Kurti: Haradinaj government will not last long (Telegrafi)
Vetevendosje leader, Albin Kurti, said in an interview to the Sarajevo-based television channel TV1 that the Ramush Haradinaj-led government of Kosovo will not last long as it only has 52 of a total of 120 MPs. “We expected Mr. Haradinaj to be different but ever since he sat on the prime minister’s chair, he has continued with concessions to Serbia and neoliberal privatisations as his predecessors,” Kurti said.

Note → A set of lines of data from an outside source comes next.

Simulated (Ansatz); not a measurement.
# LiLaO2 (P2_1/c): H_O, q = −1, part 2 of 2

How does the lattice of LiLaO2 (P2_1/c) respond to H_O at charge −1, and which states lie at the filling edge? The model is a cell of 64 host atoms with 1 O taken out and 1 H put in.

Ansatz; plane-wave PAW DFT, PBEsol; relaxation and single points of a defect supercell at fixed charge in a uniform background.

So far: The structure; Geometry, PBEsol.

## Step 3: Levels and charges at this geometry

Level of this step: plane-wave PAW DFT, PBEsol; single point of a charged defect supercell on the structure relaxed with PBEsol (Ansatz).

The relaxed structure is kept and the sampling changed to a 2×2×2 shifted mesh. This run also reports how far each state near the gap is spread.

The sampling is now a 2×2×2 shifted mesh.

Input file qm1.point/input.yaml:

Speaking about the dialogue between Kosovo and Serbia, Kurti said that Kosovo President Hashim Thaci is “very weak” to lead the process as he is very much afraid of a possible indictment by the specialist chambers while Serbian President Aleksandar Vucic wants to reach a "compromise solution" before Kosovo forms its own army and because Serbia cannot join the EU without recognising independence of Kosovo. “The people of Kosovo, the opposition, despite the readiness of our president to make concessions to Vucic, will not allow this to happen as we have the experience of Bosnia and we cannot let it be repeated in Kosovo,” Kurti said.
Kurti said that the biggest problem in the Western Balkans is Serbia as it imitates Russia, “like a small octopus with tentacles stretched throughout the region.” “In Bosnia, it has the Republika Srpska, in Montenegro it has its parties that do not recognise independence of Montenegro and oppose its membership in NATO. In Kosovo, it has its parallel structures and control over the northern part, while in Macedonia it controls the opposition there,” Kurti said of Serbia adding: “I think it wants to impose itself as the main stabilizing force in the region by having the biggest destabilization power”.
Asked on who bears the responsibility for the arrest of Serbian government official Marko Djuric in the north of Kosovo last month, Kurti said: “The responsibility of Pristina is that this arrest happened ten years too late”. Kurti said the government of Kosovo made a spectacle of the arrest at a time when it was making concessions to Serbia. With regards to the killing of the Kosovo Serb political leader, Oliver Ivanovic, Kurti said Ivanovic was a convicted war criminal who seems to have felt remorse for his actions and decided to testify of “Serb crimes committed in Kosovo”.